Everyday shave cream play

My students have been asking me to pull out the shave cream so they could play with it and last week, we had a shave cream extravaganza….

You can really put anything in shave cream and it will be a fun experience. For example, we were talking about bugs on one day and so the children spread little plastic bugs out all over the table and the we covered them all up with shave cream…

And now it was time to dig in and start looking for all those bugs.  The children used tweezers and their hands to hunt for the bugs…

You really don’t have to add anything to shave cream to make it a fun experience. My students will sit and play in it for the longest time but I always like to mix it up a bit.  Another way we mixed the shave cream experience up was by adding a tray of water. It was just a small tray so the children could rinse off their bugs but the children loved how the water changed the feel of the shave cream to an even more silky or creamy texture…

I don’t think we ever did find those bugs.  I know that they are in there some where! Eventually, the children found all the bugs and we set them aside for one more adventure. Since we were already elbow deep in shave cream, I decided we might as well try at least one more thing that I had been thinking about…

So we added a bottle of clear water beads to our shave cream play.  I have a ton of waterbeads that I picked up at the beginning of the year from the Dollar Tree so this was a good chance to try a different kind of play with them…

I was only planning on adding a few water beads but the children talked me into adding the entire bottle to our creamy, watered down, now bugless shave cream play…

Talk about texture overload! The children loved it – the waterbeads added just that right touch of texture to the shave cream play. They were still smooth and soft but they were bumpy too.  Perhaps next time we will add colorful waterbeads to our shave cream play. The clear ones pretty much got lost inside the shave cream so you couldn’t see them but you could definitely feel them…
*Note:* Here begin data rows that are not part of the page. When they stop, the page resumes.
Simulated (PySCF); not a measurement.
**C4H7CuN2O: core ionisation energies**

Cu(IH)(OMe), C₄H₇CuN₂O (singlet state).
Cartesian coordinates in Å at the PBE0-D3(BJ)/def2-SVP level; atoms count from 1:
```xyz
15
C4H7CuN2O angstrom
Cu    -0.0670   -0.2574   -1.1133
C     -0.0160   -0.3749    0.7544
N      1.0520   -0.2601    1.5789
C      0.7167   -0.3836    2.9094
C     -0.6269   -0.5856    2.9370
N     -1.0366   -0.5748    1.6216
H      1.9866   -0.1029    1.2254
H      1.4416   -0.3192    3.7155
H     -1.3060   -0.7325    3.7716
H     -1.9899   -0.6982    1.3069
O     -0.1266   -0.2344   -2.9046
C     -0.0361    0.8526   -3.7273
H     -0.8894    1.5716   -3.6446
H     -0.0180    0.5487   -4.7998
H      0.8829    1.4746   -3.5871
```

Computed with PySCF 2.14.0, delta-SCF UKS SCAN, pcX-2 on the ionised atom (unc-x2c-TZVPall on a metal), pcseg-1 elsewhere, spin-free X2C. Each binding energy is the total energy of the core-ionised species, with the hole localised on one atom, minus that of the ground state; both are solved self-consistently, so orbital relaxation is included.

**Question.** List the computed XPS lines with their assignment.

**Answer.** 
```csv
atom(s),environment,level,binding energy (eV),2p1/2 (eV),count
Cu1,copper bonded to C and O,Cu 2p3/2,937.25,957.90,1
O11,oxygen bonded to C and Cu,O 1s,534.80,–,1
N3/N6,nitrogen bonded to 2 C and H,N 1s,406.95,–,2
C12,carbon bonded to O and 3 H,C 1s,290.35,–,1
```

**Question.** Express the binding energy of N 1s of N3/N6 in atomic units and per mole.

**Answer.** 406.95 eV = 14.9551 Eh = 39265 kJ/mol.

As fun as our shave cream play was without color, we decided to finish off our play by adding a little color. So I simply squirted out a few lines of paint on top of the shave cream so the children could mix it in…

The nice thing about shave cream play is that everything, and I mean everything, comes out much cleaner at the end of our day. The table was a bright white, the paint tubes were not tacky anymore, our bugs were now germ free, and our hands probably haven’t been this clean since the last time we played in shave cream…

So for those of you who are going to inevitably write me and tell me how some higher up authority that has no name that you can identify and probably doesn’t work in an early childhood classroom and doesn’t trust early childhood teachers to handle shave cream responsibly and thinks that the risks are greater then the benefits and thinks that all kids will just eat it has told you through some sort of written policy rather than walking in your classroom and observing the benefits that you can’t use shave cream in your classroom, please accept my sincerest apology for sharing the fun we had today. Since my kids do have a say as to what goes on in my classroom, we enjoyed our shave cream extravaganza!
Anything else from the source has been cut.